In the given figure, ABCD is a parallelogram. If ar(∆BAP) = 10cm² & are(∆CPD) = 30cm² then find ar(//gm ABCD)
Answers
Answer:
Area of this parallelogram is 80cm^2.
Step-by-step explanation:
Draw a line on BC parallel to AB & DC from point P. And let the drawn line touches the line BC at O.

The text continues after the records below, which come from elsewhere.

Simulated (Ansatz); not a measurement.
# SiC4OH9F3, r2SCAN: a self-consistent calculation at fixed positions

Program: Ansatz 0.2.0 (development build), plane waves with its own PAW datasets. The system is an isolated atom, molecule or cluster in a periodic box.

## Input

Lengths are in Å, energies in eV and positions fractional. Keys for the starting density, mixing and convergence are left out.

= > area of ∆POB = area of ∆PAB { since both are congruent }
= > area of ∆POB = 10 cm^2
= > area of ∆POC = area of ∆PDC { since both are congruent }
= > area of ∆POC =30 cm^2
Thus,
= > Area of ∆BPC = area of POB + area of POC = 30 cm^2 + 10 cm^2 = 40 cm^2
= > Area of the parallelogram = area of ∆PAB + area of ∆PDC + area of BPC
= > Area of the parallelogram = 30 cm^2 + 10 cm^2 + 40 cm^2 = 80 cm^2
Hence, area of the parallelogram is 80 cm^2.
ar (∆ BAP) = 10 cm ²
ar (∆CPD) = 30 cm²
Let draw a line PO parallel to AB and DC
As we know that if a triangle and parallelogram are on same base and between same parallels that the area of triangle will be half of the area of parallelogram.
2 × ar(∆PBC) = ar( ABCD )
Now in ar( ∆ ABP) = ar( ∆ BPO )
and ar(∆DCP) = ar(∆POC)
Because these are congurent
ar(∆POB ) = 10 cm²
ar (∆POC) = 30 cm²
Area of∆ PBC = ar(∆POB) + ar(∆POC)
ar(∆PBC) = 10+30 = 40 cm²
Area of ABCD = 2{ar(∆PBC)
Area of ABCD = 2 × 40
Area of ||gm ABCD = 80 cm²